If you want to be prompted when an error occurs, you can add the option --quit_on_error. In this case, the error log will be as follows:
2015-10-28 14:58:29,499 808 WARNING failed to parse line 12 2015-10-28 14:58:29,502 809 WARNING Traceback (most recent call last): File "format_importer.py", line 804, in main sa.track(distinct_id, event, properties) File "/Users/padme/git/sa2/tools/format_importer/sensorsanalytics/sdk.py", line 118, in track data = self._normalize_data(data) File "/Users/padme/git/sa2/tools/format_importer/sensorsanalytics/sdk.py", line 149, in _normalize_data raise SensorsAnalyticsIllegalDataException("property [distinct_id] must not be empty") sensorsanalytics.sdk.SensorsAnalyticsIllegalDataException: property [distinct_id] must not be empty 2015-10-28 14:58:29,502 618 INFO end import nginx 2015-10-28 14:58:29,502 835 ERROR failed to import, please fix it and run with[--skip_cnt 11] again!
Note the prompt below, which indicates that 11 lines have been successfully imported. After fixing the data in the 12th line, add the parameter --skip_cnt 11 to the previous command.
It is important to note that for MySQL, in order to prevent irreversible data errors, please ensure that querying the SQL multiple times will yield consistent results, i.e.:
- No new data is being written, for example, by adding WHERE to ensure only historical data is imported.
- Adding sorting options to the query result to ensure consistent order, for example, by adding ORDER BY.
4. When using MySQL to join two tables and import them, why am I getting the error 'distinct_id / timestamp / event is empty' even though there is data?
Note that if the SQL involves joining two tables, the column names must be unique or aliases must be used. The column names here represent the parameters for distinct_id_from, timestamp_from, and event_from, as well as the names of the imported properties.
For example, the SQL is as follows:
SELECT a.uid, a.event, a.time, b.property1, b.property2 FROM a JOIN b ON a.action_id = b.action_id
The running parameters need to be specified as:
--distinct_id_from 'uid' \ --timestamp_from 'time' \ --event_from 'event'
The imported property names are (property1, property2) instead of (b.property1, b.property2).

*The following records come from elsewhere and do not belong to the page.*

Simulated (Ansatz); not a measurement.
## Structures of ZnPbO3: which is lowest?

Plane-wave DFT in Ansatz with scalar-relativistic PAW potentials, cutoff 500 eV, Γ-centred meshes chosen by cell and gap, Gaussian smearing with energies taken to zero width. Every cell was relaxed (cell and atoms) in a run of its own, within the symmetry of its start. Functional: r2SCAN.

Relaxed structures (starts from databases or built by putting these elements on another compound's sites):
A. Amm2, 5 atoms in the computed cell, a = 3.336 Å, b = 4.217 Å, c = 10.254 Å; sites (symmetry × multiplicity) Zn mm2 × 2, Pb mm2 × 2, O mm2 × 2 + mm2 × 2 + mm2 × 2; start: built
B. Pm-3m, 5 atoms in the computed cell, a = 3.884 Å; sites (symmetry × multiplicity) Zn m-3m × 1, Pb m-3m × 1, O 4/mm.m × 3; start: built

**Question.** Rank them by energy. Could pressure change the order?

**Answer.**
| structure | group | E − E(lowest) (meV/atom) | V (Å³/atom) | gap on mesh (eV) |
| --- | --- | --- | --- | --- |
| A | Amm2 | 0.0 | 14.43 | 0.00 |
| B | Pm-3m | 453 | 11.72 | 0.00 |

If the column names are not unique, another way is to use aliases. For example, the SQL statement is as follows:
SELECT a.u AS uid, a.e AS event, a.t AS time, b.property AS property1, a.property AS property2 FROM a JOIN b ON a.action_id = b.action_id
The specified parameters to run are:
--distinct_id_from 'uid' \ --timestamp_from 'time' \ --event_from 'event'
The imported property names are (property1, property2).
5. How to convert a value to a text/numeric format when importing using MySQL?
MySQL has a CAST function to support type conversion.
For example, if there is a column named property1 of type int and a column named property2 of type varchar(10) in MySQL, you can use the following SQL statement:
SELECT CAST(property1 AS CHAR(10)) AS property1, CAST(property2 AS SIGNED) AS property2 FROM test_table;
This converts the value of property1 to a text of length 10 and the value of property2 to numeric.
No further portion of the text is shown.